US climate policy remains a risk for shipping strategy
The US is of the view that efforts to decarbonise shipping are nothing more than wealth redistribution under the guise of environmental protection and therefore against American interests
The US boycott of MEPC talks does not mean US disengagement on climate policy; quite the contrary. Instead it marks the start of a US-led dismantling of multilateral efforts to reduce shipping emissions. The impact will be felt far beyond this week’s pivotal meeting inside the IMO
IF THIS week’s last-minute show of force from the US, warning other governments not to support a global carbon price on shipping at the International Maritime Organization, was a serious attempt to derail negotiations, it appears to have failed.
But the risk is not limited to this week’s negotiations.
The mood within the IMO halls on Thursday remained unflustered on the subject of US derailment and more concerned with the urgent task of nailing down the detail of the greenhouse gas strategy before the end of the week.
Beyond the pivotal outcome of the negotiations, however, the prospect of an aggressively anti-climate policy US government poses a significant risk to shipping’s decarbonisation trajectory.
While US opposition at the IMO had been widely anticipated, and largely priced into expectations, the threat of “reciprocal measures” to protect the US from any agreed regulation will now have to be factored into policy at a level far beyond the government representatives tasked with IMO negotiations.
The US position, delivered directly to the London embassies of IMO member states this week, notably circumventing the IMO as an institution, makes clear that the US will not be engaging in the IMO debate.
Whether it continues to engage as a member state at all, remains to be seen.
As recently as last week, US representatives had submitted a paper outlining their work on the development of a safety framework to support the reduction of GHG emissions from ships using new technologies and alternative fuels.
Only days later, US policy disavowed its own involvement in that policy framework, stating that the IMO’s pursuit of emissions reduction regulations “would unwisely promote the use of hypothetical expensive and unproven fuels at the expense of existing and proven technologies that fuel global shipping fleets”.
This is no mere disagreement over detail. The US is demanding that the US “halt all efforts to proliferate the deeply unfair agenda reflected in the Paris Agreement in other fora”.
US threats against IMO member states who continue to engage in the process suggest this proactive opposition will not stop once an IMO agreement is in place. It also suggests that the US is prepared to undermine the IMO system and pursue bilateral agreements with those member states prepared to engage on US terms.
“The US will engage with partners on energy and investment and issues of common interest,” said the diplomatic missive.
Disengagement at the IMO on climate talks is just part of a wider dismantling of climate policy and a systematic US assault on multilateral agencies pursuing a climate agenda.
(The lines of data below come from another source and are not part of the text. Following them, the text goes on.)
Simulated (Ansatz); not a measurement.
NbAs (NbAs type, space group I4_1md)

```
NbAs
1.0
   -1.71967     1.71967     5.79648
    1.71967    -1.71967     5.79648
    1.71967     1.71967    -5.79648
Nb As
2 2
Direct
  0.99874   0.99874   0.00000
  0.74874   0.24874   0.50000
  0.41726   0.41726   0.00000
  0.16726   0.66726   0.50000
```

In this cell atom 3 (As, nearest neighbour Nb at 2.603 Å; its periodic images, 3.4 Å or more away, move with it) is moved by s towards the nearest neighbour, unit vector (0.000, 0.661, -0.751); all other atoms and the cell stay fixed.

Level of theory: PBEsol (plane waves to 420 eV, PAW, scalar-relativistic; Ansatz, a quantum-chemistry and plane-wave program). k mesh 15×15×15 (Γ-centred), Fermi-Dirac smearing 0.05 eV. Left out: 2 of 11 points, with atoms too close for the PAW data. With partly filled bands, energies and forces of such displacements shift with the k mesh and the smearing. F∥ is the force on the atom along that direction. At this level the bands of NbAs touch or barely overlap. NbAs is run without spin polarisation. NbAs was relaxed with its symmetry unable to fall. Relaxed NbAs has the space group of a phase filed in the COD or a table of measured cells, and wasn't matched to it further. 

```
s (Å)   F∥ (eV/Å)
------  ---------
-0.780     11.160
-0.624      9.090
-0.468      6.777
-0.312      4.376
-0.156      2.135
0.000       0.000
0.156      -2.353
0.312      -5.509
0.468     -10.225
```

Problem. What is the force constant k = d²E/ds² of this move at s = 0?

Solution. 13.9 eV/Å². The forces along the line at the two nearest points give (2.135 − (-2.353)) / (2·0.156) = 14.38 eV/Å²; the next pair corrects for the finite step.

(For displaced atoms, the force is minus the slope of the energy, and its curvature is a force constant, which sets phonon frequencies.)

While US representatives are understood to be present in Seoul this week at a Clean Energy Ministerial meeting that will discuss shipping decarbonisation, the same language used in the IMO warning is being used in meetings there.
Lloyd’s List understands a similar statement is likely to appear shortly at the IMO’s equivalent UN aviation agency, the International Civil Aviation Organization.
Earlier this week the Trump administration pulled funding for the US Global Change Research Program, the entity that produces the federal government’s signature climate change study.
The end of the contract, first reported by Politico, effectively ends the federal government’s climate research programme that advised policy.
Last week, the US withdrew from a flagship global climate financing programme. The so-called Just Energy Transition Partnership (JETP), was an initiative launched in 2021 to assist South Africa, Indonesia and Vietnam to abandon fossil fuels and move to renewable energy through a combination of loans, grants and private finance.
The statement issued to ministries announcing the withdrawal used much of the same language issued to IMO member states.
While US retrenchment from the international foras creating shipping decarbonisation policy has been largely anticipated, the concern is that whatever agreement the IMO establishes this week still needs to be approved and enacted by member state capitals.
The strong likelihood of any agreement being produced with so-called square bracket details that will need to be negotiated further, possibly until an October session can formalise the final text, leaves room for US threats to further sway the eventual outcome.
Beyond the IMO process, however, the more significant threat will come in the form of climate finance and innovation routes increasingly being shut down by a proactively anti-climate US administration.
The US’ protest against this week’s IMO talks has not made much of a splash so far, but that does not mean that it will not have a significant impact.